Sunday, December 8, 2013

One Good Man

The movie Mandela: Long Walk to Freedom has just been released and this fundamentally good man, whose life it depicts, dies at home after a long illness. Although each of us live our lives alone, through our constant 'inner life', we also live it with others in the world. What was his private  'stream of consciousness', his inner life, really like? 

 As an octogenarian, I do remember snippets of Mandela's public life - or what the news of the day told us about him.  Mandela was the founder of the African National Congress and its Commander-in-Chief. His name was not removed from the U.S. list of terrorists until 2008! As a young law student he opposed racial segregation and became an anti-apartheid (separation) activist, he was married twice but Winnie his second wife, and true love, ultimately became more militant than he. Truly a tragic love story.  I remember her trial in the nightly news and the accusation that she approved of 'necklacing' i.e. burning people alive using tires soaked in gas!
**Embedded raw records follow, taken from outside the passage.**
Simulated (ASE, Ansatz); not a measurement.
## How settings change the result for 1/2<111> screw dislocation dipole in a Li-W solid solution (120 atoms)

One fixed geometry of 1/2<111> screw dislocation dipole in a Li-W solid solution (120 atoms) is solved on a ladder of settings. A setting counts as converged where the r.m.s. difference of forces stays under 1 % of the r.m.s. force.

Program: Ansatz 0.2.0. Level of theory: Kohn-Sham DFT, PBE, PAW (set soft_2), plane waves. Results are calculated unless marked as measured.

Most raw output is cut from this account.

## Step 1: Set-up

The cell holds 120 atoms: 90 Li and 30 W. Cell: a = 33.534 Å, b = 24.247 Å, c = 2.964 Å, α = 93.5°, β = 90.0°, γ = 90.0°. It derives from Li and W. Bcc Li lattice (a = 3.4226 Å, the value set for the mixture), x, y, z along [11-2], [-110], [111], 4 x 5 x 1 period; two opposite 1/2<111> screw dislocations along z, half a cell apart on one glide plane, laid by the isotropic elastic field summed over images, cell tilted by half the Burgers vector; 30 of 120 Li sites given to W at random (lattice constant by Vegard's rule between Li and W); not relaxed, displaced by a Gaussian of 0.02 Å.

As a freedom fighter intent of bringing down the racist regime of South Africa, the young Mandela was accused of being involved in blowing up a power station and bombing some government buildings. His actions led to his conviction of sabotage and treason. Sentenced to life imprisonment he spent 27 years in prison, 18 of them on Robben Island in Table Bay. The trade-union movement was eventually able to mobilize mass campaigns, including economic boycotts and  international resistance, to eventually obtain his release from prison.

He started writing his story while on Robben Island. Some of it was smuggled out by released prisoners; some he buried in the prison yard. Eventually it was published and became an important resource for the recent movie.

The man we have come to respect and love today, was able to move beyond violence and hatred. Obviously it was not a part of his 'inner self'.  He once wrote, "Resentment is like drinking poison and then hoping it will kill your enemies." Even during his trial in 1961 he tried to make it clear that he was not anti-white, he was against supremacy.

In June 1990, right after his release from prison, he visited the city of Toronto. As Chair of the North York Committee on Community Race and Ethnic Relations I was invited to a  dinner in his honour at the Westin Harbour Castle. At the end of the dinner  he and his entourage came down among the  guests on their way out of the building. It so happened that he walked right past where I was standing. Unconsciously, I reached out and touched his sleeve! I don't know why, and I had never done anything like that before or since! Was it an unintended and spontaneous response to genuine goodness?

It was a reaction I will never forget, and over the years came to believe, that there was something exceptionally and basically 'good' about that man. In philosophy someone wrote  "Bonum diffusum sui"- good diffuses itself. Have you ever observed light reflecting through frosted glass, or crystal snow flakes diffused in the sun light on a cold day? And that is why we honour and respect what this good man was able to accomplish.